Search code examples
pythonpython-3.xpython-2.7setnon-deterministic

Indeterministic sets in Python 2 and 3


Python 2

Sets are collections of unordered values. If I construct a set via a set literal, e.g.

s = {'a', 'b', 'c'}

and then print it, I get the elements in some scrambled order. However, it seems that in Python 2.7, the above example always results in the same ordering:

print(s)  # set(['a', 'c', 'b']) in Python 2.7

How does Python 2.7 decide on this ordering? Even the hashes of 'a', 'b' and 'c' are not in the order produced.

Python 3

In Python 3.x (including 3.6 where dict keys are ordered) the resulting order seems to be random, though always the same within a given Python process. That is, repeatedly re-building the set literal always lead to the same ordering, as long as I do not restart the Python interpreter.

To check the ordering across multiple Python processes, consider the bash code

(for _ in {1..50}; do python3 -c "s = {'a', 'b', 'c'}; print(s)"; done) | sort -u

This will (most often) show the 6 different ways the 3 elements can be arranged. Switching out python3 with python(2), we only see the ordering ['a', 'c', 'b']. What determines the ordering in Python 3?
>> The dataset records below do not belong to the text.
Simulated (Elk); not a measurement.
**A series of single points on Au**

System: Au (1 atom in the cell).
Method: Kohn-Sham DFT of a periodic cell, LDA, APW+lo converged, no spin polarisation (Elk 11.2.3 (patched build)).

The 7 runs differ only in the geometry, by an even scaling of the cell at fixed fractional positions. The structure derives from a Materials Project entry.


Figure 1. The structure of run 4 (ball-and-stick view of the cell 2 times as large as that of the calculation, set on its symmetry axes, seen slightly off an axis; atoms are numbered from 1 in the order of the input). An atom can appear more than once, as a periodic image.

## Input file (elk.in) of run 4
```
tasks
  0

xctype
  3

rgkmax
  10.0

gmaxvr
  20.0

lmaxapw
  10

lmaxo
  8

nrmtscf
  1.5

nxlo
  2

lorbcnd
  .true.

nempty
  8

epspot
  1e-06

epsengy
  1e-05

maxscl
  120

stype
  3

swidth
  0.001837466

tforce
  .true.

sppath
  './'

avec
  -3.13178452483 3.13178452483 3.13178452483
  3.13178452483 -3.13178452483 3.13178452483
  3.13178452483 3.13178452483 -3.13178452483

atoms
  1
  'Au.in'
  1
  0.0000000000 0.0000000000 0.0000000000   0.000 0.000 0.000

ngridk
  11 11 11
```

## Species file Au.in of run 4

I see that the hash value of objects are deterministic in Python 2 while random (though constant within a Python process) in Python 3. I'm sure this is key to the full explanation.

Edit

As deceze writes in his comment, I would like to know if Python explicitly does something just to achieve this randomization, or if it happens "for free".


Solution

  • The reason for the difference in Python 3 (from Python 3.3 onwards) is that hash randomization is enabled by default, you could turn this off by setting the PYTHONHASHSEED environmental variable to a fixed value:

    $ export PYTHONHASHSEED=0
    $ (for _ in {1..50}; do python3  -c "s = {'a', 'b', 'c'}; print(s)"; done) | sort -u
    {'a', 'b', 'c'}
    

    Equally you can turn hash randomization on in Python 2 with the -R flag:

    $ (for _ in {1..50}; do python2 -R -c "s = {'a', 'b', 'c'}; print(s)"; done) | sort -u
    set(['a', 'b', 'c'])
    set(['a', 'c', 'b'])
    set(['b', 'c', 'a'])
    set(['c', 'b', 'a'])
    

    Note, you don't generally want to turn it off since having hash randomization enabled helps protect against certain denial-of-service attacks.